Essentially, on the most simplistic level, if Georgia Southern fans want to pay their players, the Eagle Nation Collective — which is not directly affiliated with the university — is the most streamlined way to do so. It’s no different than other collectives around the country and the move might be a little bit late in the grand scheme of things.
That said, it’s better to be late than never introduce a university-endorsed NIL collective at all!
Georgia Southern Athletics continues to prioritize and increase its overall support for our student-athletes, including maximizing their NIL opportunities. The Eagle Nation Collective is another opportunity for our fans, donors and alumni to support our student-athletes in their NIL-related activities while at Georgia Southern and when their careers are finished.
We fully support the Eagle Nation Collective.— Director of Athletics Jared Benko
To help get things up and running, the Eagle Nation Collective tapped into a surprisingly strong alumni base. No disrespect to Georgia Southern, which has established a relevant brand in the Southeast, but it wouldn’t be the first school you think of in terms of music or the NFL.

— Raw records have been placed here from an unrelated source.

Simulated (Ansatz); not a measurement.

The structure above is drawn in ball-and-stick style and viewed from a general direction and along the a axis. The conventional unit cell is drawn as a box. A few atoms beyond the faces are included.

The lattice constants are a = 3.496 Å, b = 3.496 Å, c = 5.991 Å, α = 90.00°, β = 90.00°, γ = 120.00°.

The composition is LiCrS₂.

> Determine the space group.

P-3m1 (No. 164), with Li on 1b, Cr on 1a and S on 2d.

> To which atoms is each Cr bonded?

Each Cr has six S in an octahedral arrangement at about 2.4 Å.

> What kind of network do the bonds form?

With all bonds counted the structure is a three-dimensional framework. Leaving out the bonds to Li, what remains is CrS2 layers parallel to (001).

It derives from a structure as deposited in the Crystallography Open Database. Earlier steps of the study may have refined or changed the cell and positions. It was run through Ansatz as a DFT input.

And yet, the Eagles have a decent group of talent on which to boast.
Georgia Southern’s collective went all-out for the rollout.
Buffalo Bills kicker Tyler Bass, Atlanta Falcons kicker Younghoe Koo and Chicago Bears cornerback Kindle Vildor are among those to push the collective and its efforts. As were two country music stars.
Cole Swindell, who majored in marketing at GSU, also got in the mix.
So did Luke Bryan. Bryan graduated from the university in 1999 with a degree in business administration.
For Luke Bryan and Cole Swindell to get involved with the NIL push is a big deal. They have big platforms in that part of the country, for one. Perhaps more importantly, they both reach a wide age demographic.
Getting high-profile, big-pocket boosters to donate to an NIL collective is one thing. Getting everyone else to donate is another. It has to be relatable. It has to be accesible.
Cole Swindell and Luke Bryan are both of those things.